On board ship to Durban, South Africa, Quatermain, an ageing but hardy African hunter, is introduced to a giant of a man, Sir Henry Curtis and his ex-navy sidekick Captain Good, who are seeking Curtis’ brother who disappeared into the African interior two years previously in search of a legendary kingdom. Quatermain just happens to have come into possession of a map of the route, years earlier, from a dying Portuguese explorer. And so the three team up and set off, accompanied by some ill-fated Kaffir helpers and the striking Zulu, Umbopa, who is to play a key role in the plot.

Tone and humour

The text isn’t as dated as you’d expect. It is kept fresh by the rhythm and pacing of Haggard’s plot, moving confidently from one tense action scene to another. And it is written in an open, serviceable prose, very unlike the clotted Latinate phrasing of ‘literary’ authors of the time. The prose is frequently adorned with hilariously over-the-top poetic descriptions of the African scenery or 5th form thoughts about the meaning of Life. And Haggard’s good humour (English and self-deprecating and often schoolboyish) comes through in every line:

I shook my head and looked again at the sleeping men, and to my tired and yet excited imagination it seemed as though death had already touched them… All sorts of reflections of this sort passed through my mind – for as I get older I regret to say that a detestable habit of thinking seems to be getting a hold of me – while I stood and stared at those grim yet fantastic lines of warriors sleeping.

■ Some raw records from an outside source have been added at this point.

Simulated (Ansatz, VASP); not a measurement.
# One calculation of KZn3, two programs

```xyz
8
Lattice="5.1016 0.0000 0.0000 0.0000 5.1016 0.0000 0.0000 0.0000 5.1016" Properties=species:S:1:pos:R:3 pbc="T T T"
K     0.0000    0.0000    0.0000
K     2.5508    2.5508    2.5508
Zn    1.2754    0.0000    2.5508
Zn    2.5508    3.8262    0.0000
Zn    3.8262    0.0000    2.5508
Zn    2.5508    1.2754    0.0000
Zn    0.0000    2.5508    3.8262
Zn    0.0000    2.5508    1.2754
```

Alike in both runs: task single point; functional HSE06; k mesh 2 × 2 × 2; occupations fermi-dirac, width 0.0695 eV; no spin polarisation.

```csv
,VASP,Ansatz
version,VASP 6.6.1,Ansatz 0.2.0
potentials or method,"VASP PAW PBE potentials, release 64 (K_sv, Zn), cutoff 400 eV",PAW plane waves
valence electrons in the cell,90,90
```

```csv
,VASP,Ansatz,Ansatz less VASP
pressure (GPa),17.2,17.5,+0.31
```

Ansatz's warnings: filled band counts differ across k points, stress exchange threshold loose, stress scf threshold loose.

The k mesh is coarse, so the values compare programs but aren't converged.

‘Curtis,’ I said to Sir Henry, ‘I am in a condition of pitiable funk.’

Not as racist as expected

Haggard’s attitude to Africans is noticeably sympathetic. Early on he says he’s met plenty of blacks who are true gentlemen and plenty of whites who are not – and many overtly heroic deeds are performed by Kaffirs and blacks. One black servant dies very nobly saving Good from a rampaging elephant. And Umbopa the Zulu grows in regal stature throughout the book. When the adventurers come among the lost people of Kikuana land the black natives are highly differentiated; the king Twala may be a sadistic tyrant, the crone Gagoola an uncanny witch, but the maidens who attend them are courteous and beautiful and other leading Kikuaners like Ignosi are honest and valiant. The point is Haggard depicts blacks as variegated individuals, nothing like the appalling racism found among, say, the Boers of the same time and place.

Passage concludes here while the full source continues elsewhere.